Branch on null vs null object performance

286 Views Asked by At

Which is most efficient: using a null object, or a branch on nullptr. Example in C++:

void (*callback)() = [](){}; // Could be a class member

void doDoStuff()
    {
    // Some code
    callback();  // Always OK. Defaults to nop
    // More code
    }

vs

void (*callback)() = nullptr; // Could be a class member

void doDoStuff()
    {
    // Some code
    if(callback != nullptr)  // Check if we should do something or not
        {callback();}
    // More code
    }

The null object will always do an indirect function call, assuming the compiler cannot inline it. Using a nullptr, will always do branch, and if there is something to do, it will also do an indirect function call.

Would replacing callback with a pointer to an abstract base class affect the decision?

What about the likelihood of callback set to something other than nullptr. I guess that if callback is most likely nullptr, then it is faster with the additional branch, right?

3

There are 3 best solutions below

1
Acorn On BEST ANSWER

Which is most efficient: using a null object, or a branch on nullptr.

Assuming a given codegen solution, it will depend on your target. And, if you don't assume that, it will also depend on your code, compiler and probably moon phase.
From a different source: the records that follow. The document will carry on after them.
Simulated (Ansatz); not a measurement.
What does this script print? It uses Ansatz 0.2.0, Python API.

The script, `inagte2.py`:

Would replacing callback with a pointer to an abstract base class affect the decision?

In most scenarios that will end up being also dynamic dispatch.

What about the likelihood of callback set to something other than nullptr. I guess that if callback is most likely nullptr, then it is faster with the additional branch, right?

That would depend on the ratio and also on the hardware (whether a branch is faster or not compared to a indirect function call; which also depends on the ratio).


Just to make you aware of how subtle things are: let's assume you are talking about modern x86_64 desktop processors with the call not being inlined and with a likelihood of 99% of the time being nullptr. People told you to measure.

So you did and, in this case, let's assume you found out the branch seems faster. Great! So we should start using branches everywhere, right?

Not really, because your branch predictor will have likely made the code effectively free (branch never taken), which means you were not even comparing branches vs. indirect calls at all.

0
Xirema On

You have to test the code and find out

There's simply no way to know for certain whether this code is faster or slower without testing it—and the results of that test might not be applicable to your specific application or environment, even if the test has the same compiler and target as your build.

Compilers are very good at optimizing code, especially with respect to behavior that is semi-predictable, and CPUs are often built with Branch Prediction or other similar technologies that reduce the costs of having to branch code. So the answer depends pretty exclusively on the specific use-case of your code, the target device for your code, and the conditions under which it's operating.

0
Nicol Bolas On

None of these questions can be answer a priori. They will depend on a myriad of factors, including but not limited to, the specifics of the hardware, the specifics of the cache at the time of the call, the various code around such a call which may hide any latencies introduced, the quality of the compiler's inlining/devirtualization power (which again, depends on the specific details of all the code) and so forth.

Micro-optimizations of this sort should only be attempted when you have the exact code you intend to optimize, as well as certain knowledge that the code in question is a performance problem worthy of such optimization.